Hacker Newsnew | past | comments | ask | show | jobs | submitlogin

You get this bug because the compiler doesn't know that the function will not return and therefor assumes that the de-reference will happen even if the value is NULL. Some compilers have a (non standard) keyword to indicate that a function will not return. adding an "else" will "fix" the issue.


> Some compilers have a (non standard) keyword to indicate that a function will not return

The _NoReturn keyword was added in C11, standardising it. You can also get the now-standardised noreturn macro from stdnoreturn.h under C11, to maintain that compiler syntax.


> You get this bug because the compiler doesn't know that the function will not return and therefor assumes that the de-reference will happen even if the value is NULL.

That would be even worse reasoning.

If the compiler doesn't know that the function will not return then how could it possibly implement optimizations that remove this code?

Not returning from a function is well-defined behavior in C.

Dereferencing a pointer after a NULL check condition which doesn't return is well-defined behavior.

I understand that changing an "implicit else" to an explicit else will clue modern compilers in to the fact that the code shouldn't be removed. Regardless, removing the code in the author's example is dead wrong (quite aside of what one makes of Linus' quite persuasive argument about not even touching NULL checks which follow undefined behavior).

Edit: clarification

Edit 2: Ok, I need a sanity check.

Let's forget about functions which never return. Instead, let us change "write_error_message_and_exit();" to "return 0;" which will signal an error message to the caller. Also, assume there is a "return 1;" somewhere below the author's example.

Is there any compiler at any optimization level which would optimize out my revised conditional?


if you replace write_error_message_and_exit with a return the problem should go away. If you think that is non-obvius, I agree, that's the problem. its very easy to do the wrong thing.


Even if you assume the function returns, I don't quite understand why the if can be optimised away. The function may still have side effects if it returns, which have to happen before whatever assigning to NULL does. Those side effects may include sending data over the network, or happen in the operating system which is protected against whatever the program does, so even UB cannot affect it.

I guess UB is not assumed to include time travel...?


UB isn't a side effect, nor does it imply a sequence point or completion of other side effects. The compiler is largely free to reorder things anyway. And indeed the standard allows the compiler to bail out and throw an error during translation. UB is beyond time. But even if it were bound to time, well, unpredictable results could include accidental time travel.

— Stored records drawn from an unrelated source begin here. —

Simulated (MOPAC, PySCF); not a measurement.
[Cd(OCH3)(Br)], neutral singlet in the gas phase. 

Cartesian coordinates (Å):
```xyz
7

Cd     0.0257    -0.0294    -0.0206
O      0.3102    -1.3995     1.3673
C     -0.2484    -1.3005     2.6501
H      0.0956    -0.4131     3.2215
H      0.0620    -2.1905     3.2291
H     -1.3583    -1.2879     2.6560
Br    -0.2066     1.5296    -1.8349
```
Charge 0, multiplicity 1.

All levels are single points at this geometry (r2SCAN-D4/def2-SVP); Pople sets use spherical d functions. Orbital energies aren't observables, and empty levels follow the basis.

With UB a program is invalid in its whole, so anticausal effects are possible. Having said that, because of posix and the ability to catch signals, I believe that at least recent GCCs will try to preserve the ordering of side effects.


This is a corner of C I'm not familiar with, but does the standard say anything about functions that never return? If it doesn't say that implementations may assume functions return then that sounds more like a compiler bug than taking advantage of UB.


Previously, I saw discussion around a similar bug where the community accepted that it is not legal for compilers to optimize with the assumption that a function never returns [1]. Obviously, if a compiler can prove a function always returns, it is a perfectly reasonable optimization.

Unfortunately, one of the folks who filed a bug report against GCC submitted an obviously incorrect reproduction procedure [2]. The GCC folks closed the false bug report and the developers worked around the true bug. Some time later, a developer attempted to reproduce the bug with GCC 4.4 and succeeded, but could not reproduce it with versions 4.6 or 4.8 [3]. In my mind, this fact strongly supports the community's conclusion that the optimization is incorrect.

Finally, the intuition described in the stack overflow discussion is pretty sound: it must be possible to use control flow to avoid undefined behavior.

[1]https://stackoverflow.com/questions/20059532/are-all-functio... [2]https://gcc.gnu.org/bugzilla/show_bug.cgi?id=29968 [3]https://bugs.debian.org/cgi-bin/bugreport.cgi?bug=616180


Interesting, thanks for the links!


> This is a corner of C I'm not familiar with, but does the standard say anything about functions that never return?

A few things, but not a lot of detail.

> A function declared with a_Noreturn function specifier shall not return to its caller 6.7.4-8

It is recommended, but not enforced, that the implementation warns if this might not be the case.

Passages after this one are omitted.